Browns reportedly asking taxpayers to fund half of $2.4B new stadium, but public may be reaching breaking point

CLEVELAND, OHIO - NOVEMBER 05: A general view of the stadium during the game between the Cleveland Browns and the Arizona Cardinals at Cleveland Browns Stadium on November 05, 2023 in Cleveland, Ohio. (Photo by Jason Miller/Getty Images)

The Browns would like Cleveland taxpayers to help build a new domed stadium or renovating old one. Just a few billion dollars. (Photo by Jason Miller/Getty Images)

The Cleveland Browns are planning to become the next professional sports team ask their local government and taxpayers to fund a new stadium that would make the team billions of dollars.

According to Jeremy Pelzer of, the Browns plan on asking for taxpayers provide half the funding for a $2.4 billion domed stadium in Brook Park, or for a $1 billion upgrade to their current downtown Cleveland stadium. No official plan has been presented or accepted at this point, but either version has the public giving a huge amount of money to the billionaire Haslam family, which owns the chain of Pilot Flying J truck stops.

Browns are far from alone in this space right now. The Chicago Bears joined with local elected officials last week to announce a stadium plan that would cost taxpayers over $2 billion. The Kansas City Chiefs and Kansas City Royals are continuing to seek new money for their stadium pipe dreams.

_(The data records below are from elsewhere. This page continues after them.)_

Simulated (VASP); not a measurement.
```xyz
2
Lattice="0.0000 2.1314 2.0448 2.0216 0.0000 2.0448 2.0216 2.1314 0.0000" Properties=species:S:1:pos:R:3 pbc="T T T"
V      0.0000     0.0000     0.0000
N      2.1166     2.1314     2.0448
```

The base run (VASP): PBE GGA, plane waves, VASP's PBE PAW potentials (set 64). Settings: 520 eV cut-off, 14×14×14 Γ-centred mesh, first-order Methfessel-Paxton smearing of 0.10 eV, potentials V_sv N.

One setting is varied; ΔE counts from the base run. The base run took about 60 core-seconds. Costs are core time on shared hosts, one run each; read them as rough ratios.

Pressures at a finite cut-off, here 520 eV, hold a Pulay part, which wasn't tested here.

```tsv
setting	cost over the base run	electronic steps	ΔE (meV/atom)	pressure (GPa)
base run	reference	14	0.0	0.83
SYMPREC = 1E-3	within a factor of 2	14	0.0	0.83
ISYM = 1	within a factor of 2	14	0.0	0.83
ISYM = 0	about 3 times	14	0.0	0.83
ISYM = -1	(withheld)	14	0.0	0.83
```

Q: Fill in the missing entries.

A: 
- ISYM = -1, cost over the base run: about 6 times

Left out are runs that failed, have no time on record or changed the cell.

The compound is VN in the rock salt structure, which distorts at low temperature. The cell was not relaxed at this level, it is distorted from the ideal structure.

But as city and state governments face budget shortfalls to meet even the most basic needs of their citizens, some have been rethinking their relationships to sports teams — especially when money that might be earmarked for a stadium could be used to help the public.

Illinois Gov. J.B. Pritzker is not optimistic about the plans for the Bears’ new stadium, which he made clear last week before the team publicly announced their plan. A week doesn’t appear to have changed Pritzker’s mind, as Bears officials reportedly met with Pritzker aides on Tuesday and were faced with opinions like this one, which comes from a source with knowledge of Pritzker’s thinking. Via the Chicago Sun-Times:

“The money that comes from this hotel tax does not belong to the Bears. It does not belong to the White Sox. It does not belong to any sports team. That belongs to the taxpayer,” the source told the Sun-Times’ Tina Sfondeles. “There needs to be an evolution of thinking in the way that owners and sports teams approach asking and paying for sports stadiums. Because we are in a different world than what we were in 30 years ago. And it seems like everybody else understands that except for the people on these teams.”

There’s more evidence the tide might be turning. In April, voters in Jackson City, Missouri voters rejected a sales tax hike that would have funded a new downtown ballpark for the Royals and provided funds to update Arrowhead Stadium, home of the Chiefs. Local officials in Oakland, Calif. refused to budge when the Athletics continued to insist the city kick in a massive amount of money to stop them from moving. A similar thing happened in Glendale, Arizona a few years ago when the government decided it would not continue its relationship with the NHL’s Arizona Coyotes.

Those decisions do have consequences. The Athletics and Coyotes did make good on their promises to leave. The Coyotes announced their move to Utah a few weeks ago. The A’s are done in Oakland at the end of the 2024 season and will move to Sacramento until their new stadium in Las Vegas is finished.

But relocating to another city doesn’t solve all of a team’s problems, either, In Vegas, the A’s stadium isn’t a done deal yet. A significant chunk of the public, including the Nevada state teacher’s union, doesn’t want the state of Nevada to spend money on a privately owned baseball stadium, and they’ve sued the state and Gov. Joe Lombardo to challenge the way the ballpark is being funded.